Language is how we build bridges but is also one of the tools of oppression - used by local warlords over dominated populations, mumbled by migrants who struggle to keep safe in a world of words not their own.
The authors of the psalm chose to insert specific and unique words that must have made perfect sense to their poetic moment and yet have left many translators with puzzling options that they’ve tried their best to solve across the chasm of time, space and political realities.
Today’s psalm, another very famous poem that has been translated, composed and adapted to liturgical use in several religious settings both Jewish and Christian, opens up with the admission that language can be a barrier between people - and liberation is at times the only way to break free of its hold. The entire psalm becomes a playground for examining what liberty is about - national, ethnic, individual, linguistic, and spiritual. There are a few layers to every text and several ways to make sense of every poem -- and Psalm 114 has become a roadmap to navigating language towards its farthest shores.

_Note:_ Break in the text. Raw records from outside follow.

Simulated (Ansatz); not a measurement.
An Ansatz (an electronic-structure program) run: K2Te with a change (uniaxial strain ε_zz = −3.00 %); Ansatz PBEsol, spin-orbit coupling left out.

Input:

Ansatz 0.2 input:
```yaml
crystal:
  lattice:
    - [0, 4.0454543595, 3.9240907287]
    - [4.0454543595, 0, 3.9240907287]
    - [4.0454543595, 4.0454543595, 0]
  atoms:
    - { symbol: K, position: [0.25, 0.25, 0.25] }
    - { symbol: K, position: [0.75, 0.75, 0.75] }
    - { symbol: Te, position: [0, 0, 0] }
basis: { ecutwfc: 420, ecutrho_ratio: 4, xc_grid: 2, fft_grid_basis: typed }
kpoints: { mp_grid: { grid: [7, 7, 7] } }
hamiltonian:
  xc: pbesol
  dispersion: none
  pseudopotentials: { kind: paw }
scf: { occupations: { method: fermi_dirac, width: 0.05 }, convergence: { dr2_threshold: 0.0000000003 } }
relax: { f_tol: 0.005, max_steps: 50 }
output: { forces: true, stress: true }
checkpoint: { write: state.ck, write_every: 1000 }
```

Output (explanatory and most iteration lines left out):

This psalm is the second in the Hallel collection, popular in the Jewish tradition because it’s also part of the Passover Seder, and in Christian traditions because it’s often part of Vespers and of other liturgical moments such as funerals. It’s about the Exodus from Egypt, but also about the crossing of the Jordan into the Promised Land - two moments when bodies of water split to let history happen - nature responding to culture. And it includes images of nature shape shifting in response to the divine demand for human freedom and sovereignty -- hills dancing like cows, bodies of water split in two to enable human redemption.
It begins with a clear time stamp:
בְּצֵ֣את יִ֭שְׂרָאֵל מִמִּצְרָ֑יִם בֵּ֥ית יַ֝עֲקֹ֗ב מֵעַ֥ם לֹעֵֽז׃
When Israel went forth from Egypt,
the house of Jacob from a nation with foreign speech.
Ps. 114:1
Those last two words 'foreign speech’ are hotly contested between translators. The Hebrew ‘Ma’am Loez’ has been also rendered as ‘strange speech’, ‘foreign language’ or ‘barbarous-tongued folk’. This long one, by Alter, takes its cue from the Greek translation that imagined the Barbarians as those whose foreign speech was inteligible to them, just as the Hebrews in Egypt has to contend with Egyptian - not their own.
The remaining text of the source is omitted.